Disabled activists have raised concerns about the work of the government’s Equality 2025 advisory body of disabled people, and changes to its role and membership.
Equality 2025 was set up in 2006 to advise the government on achieving equality for disabled people by 2025.
But the government is cutting its membership from a maximum of 25 to just eight, and plans to turn it into a “high-level advisory group”.
Anne Novis, a disabled advisor to the Metropolitan police and the Home Office, said such an advisory group would never be able to represent disabled people’s organisations (DPOs) and she did not believe Equality 2025 would “actually make a difference or ensure equality by 2025”.
She added: “I may be wrong but as this group does not feed back on its work and what it has achieved so far it does not have the confidence of disabled people’s organisations and communities.”
Caroline Ellis, joint deputy chief executive of RADAR, also raised concerns. She said: “I would like to see a body within government that can stop government in its tracks occasionally.
“There is a very strong case for having a well-resourced, representative, diverse group that can really help government mainstream effectively.
“I think Rowen Jade (chair of Equality 2025) is brilliant. I would just like to see it having more of a profile and given more clout.”

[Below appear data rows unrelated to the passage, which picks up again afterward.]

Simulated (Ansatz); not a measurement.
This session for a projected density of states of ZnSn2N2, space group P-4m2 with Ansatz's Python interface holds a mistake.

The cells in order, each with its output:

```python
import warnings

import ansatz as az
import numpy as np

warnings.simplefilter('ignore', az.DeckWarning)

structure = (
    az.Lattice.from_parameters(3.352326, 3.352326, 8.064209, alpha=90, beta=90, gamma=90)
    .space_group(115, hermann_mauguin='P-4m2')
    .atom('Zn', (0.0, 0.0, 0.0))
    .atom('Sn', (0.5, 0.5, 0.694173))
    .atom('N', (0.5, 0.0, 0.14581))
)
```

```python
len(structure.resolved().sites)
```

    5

Jaspal Dhani, chief executive of the United Kingdom Disabled People’s Council, said the lack of communication about its work meant Equality 2025 risked becoming “invisible”, making it difficult for disabled people and DPOs to trust.
Jade stressed that Equality 2025 had never claimed to represent DPOs and that although many of its members had been grassroots campaigners, it was a non-departmental public body whose role was to advise government.
She said much of their work had to remain confidential to protect relationships with the government departments they advised on developing policies.
Another member of Equality 2025 said the need for confidentiality was “very frustrating” because “it looks like we do nothing, when in fact we have given vital advice to government on really key issues”.
Equality 2025 is advising the government on plans to set up a “network of networks” of disabled people to monitor the implementation of its independent living strategy, which Jade hoped would play a part in bringing about change.
She said a smaller Equality 2025 would mean the loss of “some very good thinkers and communicators” but was “confident that the quality of the advice that we give to government will not be downgraded in any way”.
She added: “If I didn’t believe in the work that Equality 2025 was doing I would be the first to resign.
“But I believe that our remit and that the work that we are doing is very definitely in the best interests of the majority of disabled people.”